External memory and hyperparameters

Hello,

my data set is too big to fit in RAM and therefore I have to use the external memory. This implies I’d either have to use DMatrix (which I do, currently) or write my own data provider.

The problem is that I’d like to optimize hyperparameters, preferably using the sklearn’s API. Unfortunately, the XGBClassifier expects X and Y arrays and not the DMatrix.

Did anyone solve such issue?

Here’s MWE with a tiny, fake data set:

import numpy as np
import xgboost as xgb
from sklearn.metrics import confusion_matrix
from sklearn.model_selection import GridSearchCV

if __name__ == '__main__':
    clf = xgb.XGBClassifier()
    clf = GridSearchCV(
        clf,
        {
            'n_estimators': [2, 3],
            'max_depth': [1, 2]
        },
        cv=2
    )

    x = np.concatenate(
        [np.random.uniform(-1, 1, 100).reshape(-1, 1), np.random.random_integers(0, 2, 100).reshape(-1, 1)],
        axis=1
    )
    y = np.random.random_integers(0, 1, 100)

    # NUMPY ARRAY
    model = clf.fit(x, y)

    test_x = np.array([[-.32, 2], [.44, 1], [.96, 2], [-.01, 1], [.45, 0]])
    test_y = np.array([0, 0, 1, 1, 1])
    test_predicted = model.predict(test_x)

    cm = confusion_matrix(test_y, test_predicted)

    # DMATRIX
    dmatrix = xgb.DMatrix(x, y)
    # clf.???

I don’t think it’s currently possible using the sklearn API.
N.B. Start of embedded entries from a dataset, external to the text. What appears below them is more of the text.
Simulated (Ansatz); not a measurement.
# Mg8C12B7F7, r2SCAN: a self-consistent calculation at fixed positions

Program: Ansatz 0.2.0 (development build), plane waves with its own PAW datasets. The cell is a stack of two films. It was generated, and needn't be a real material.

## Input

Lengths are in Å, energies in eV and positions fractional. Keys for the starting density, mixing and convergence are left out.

Could you use the xgboost.cv method? Link to docs: https://xgboost.readthedocs.io/en/latest/python/python_api.html#module-xgboost.training

I thought about using sklearn.model_selection.RandomizedSearchCV or sklearn.model_selection.GridSearchCV and pass xgb.XGBoostClassifier as a model, then fit it with xgb.DMatrix which, I’m affraid is impossible. At least that was something I found intuitive.

Do you suggest me to just use the xgboost.cv method multiple times with different model parameters?

Hmm good point it still won’t do what you want it to do.

What if you wrap the XGB learner and override the fit function something like (untested code):

class XGBSKWrapper(object):
  def __init__(self):
    self.booster = None

  def fit(self, X, y):
    dmatrix = DMatrix(X, y)
    self.booster = xgb.train(dmatrix, ...)

  def score(self, X, y):
    # Return the booster score here...

then you pass that object to the CV function. AFAIK the CV expects the estimator to provide the fit and score functions only.

See sklearn’s docs as well: User Guide and GirdSearchCV

Edit: This will require loading X, y into memory so I don’t know if it will help your case. Maybe numpy.memmap could help but my guess is something would break.

That wouldn’t work for me, unfortunately. Thanks for your commitment.

I’m going to use hyperopt along xgb.cv.